Found this Album in Phoenix, Az last month.
Tucked inside the front page are some dried flowers. Makes you wonder who saved them and why and how long ago. Not sure how long they will hold up.
Cabinet Card, CDV pictures and a tin type are still within the album.
Some of the photos inside are labeled with the following names. There are many others without identifcation.
Mrs. Cayton’s and Frank Carmack’s Mother Caroline Berry Carmack
Jacob A. Cayton
Bessie Cayton. Sweet Springs, Mo (photo of older girl in white below)
Mrs. J.A. Cayton, Sweet Springs, Mo , 1 South Park Street
Charlotte C. Carmack, Sweet Springs, Mo (photo of little girl below) (Looking at census records there is a Charlotte in 1910, parents listed are Thomas H. Carmack and Anna E. Carmack. Siblings Albert and William F. Carmack.)
Wm. D. Carmack
When googling some of the names found this on the internet, contains both names Carmack and Cayton in MO.
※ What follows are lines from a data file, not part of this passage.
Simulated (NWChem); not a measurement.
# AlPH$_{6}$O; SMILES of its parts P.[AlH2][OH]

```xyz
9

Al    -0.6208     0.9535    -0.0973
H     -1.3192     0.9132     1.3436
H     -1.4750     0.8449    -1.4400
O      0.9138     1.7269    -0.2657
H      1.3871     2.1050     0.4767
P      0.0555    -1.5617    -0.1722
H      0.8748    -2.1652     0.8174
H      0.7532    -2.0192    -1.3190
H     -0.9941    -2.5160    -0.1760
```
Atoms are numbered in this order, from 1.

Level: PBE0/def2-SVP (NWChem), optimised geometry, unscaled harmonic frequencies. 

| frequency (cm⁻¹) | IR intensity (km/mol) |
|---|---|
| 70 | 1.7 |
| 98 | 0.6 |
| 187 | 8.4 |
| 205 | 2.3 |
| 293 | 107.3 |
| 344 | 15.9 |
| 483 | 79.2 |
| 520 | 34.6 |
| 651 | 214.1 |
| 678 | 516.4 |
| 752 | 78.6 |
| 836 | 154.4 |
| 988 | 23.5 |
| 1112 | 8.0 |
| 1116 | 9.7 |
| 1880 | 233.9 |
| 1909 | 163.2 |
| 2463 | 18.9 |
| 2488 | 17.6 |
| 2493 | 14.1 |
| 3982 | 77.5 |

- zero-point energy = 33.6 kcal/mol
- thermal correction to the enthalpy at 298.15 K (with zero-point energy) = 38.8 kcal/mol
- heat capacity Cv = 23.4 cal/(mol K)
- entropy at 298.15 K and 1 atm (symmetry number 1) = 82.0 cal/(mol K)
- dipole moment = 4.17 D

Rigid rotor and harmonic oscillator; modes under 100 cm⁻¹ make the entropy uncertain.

Wm. D. CARMACK, P. O., Brownsville. A son of Joseph and Sarah Carmack, was born July 16, 1821, on a farm in East Tennessee. In 1842, with his parents, he moved to Missouri, and settled on a farm near Brownsville, Saline county. He was married October 4, 1849, to Miss Caroline W. Berry, of Saline county. They have had seven children, only three of whom are now living: Mrs. Emma Cayton, Joseph Franklin, and Sallie. In 1848 he started a carding-machine in Brownsville, which he ran about two years, and then sold out to Asa Pennington, in 1850, and went to California, where he only remained one year, and then returned to Brownsville. For several years after his return he engaged in the manufacture of wagons, carriages, etc. In 1872 he received as partner, Mr. Jacob A. Cayton, and is now the head of the firm of Carmack, Cayton & Co. The firm have an extensive trade. Is a member of A. F. & A. M. His wife was born in 1830, and moved to Saline with her parents in 1837.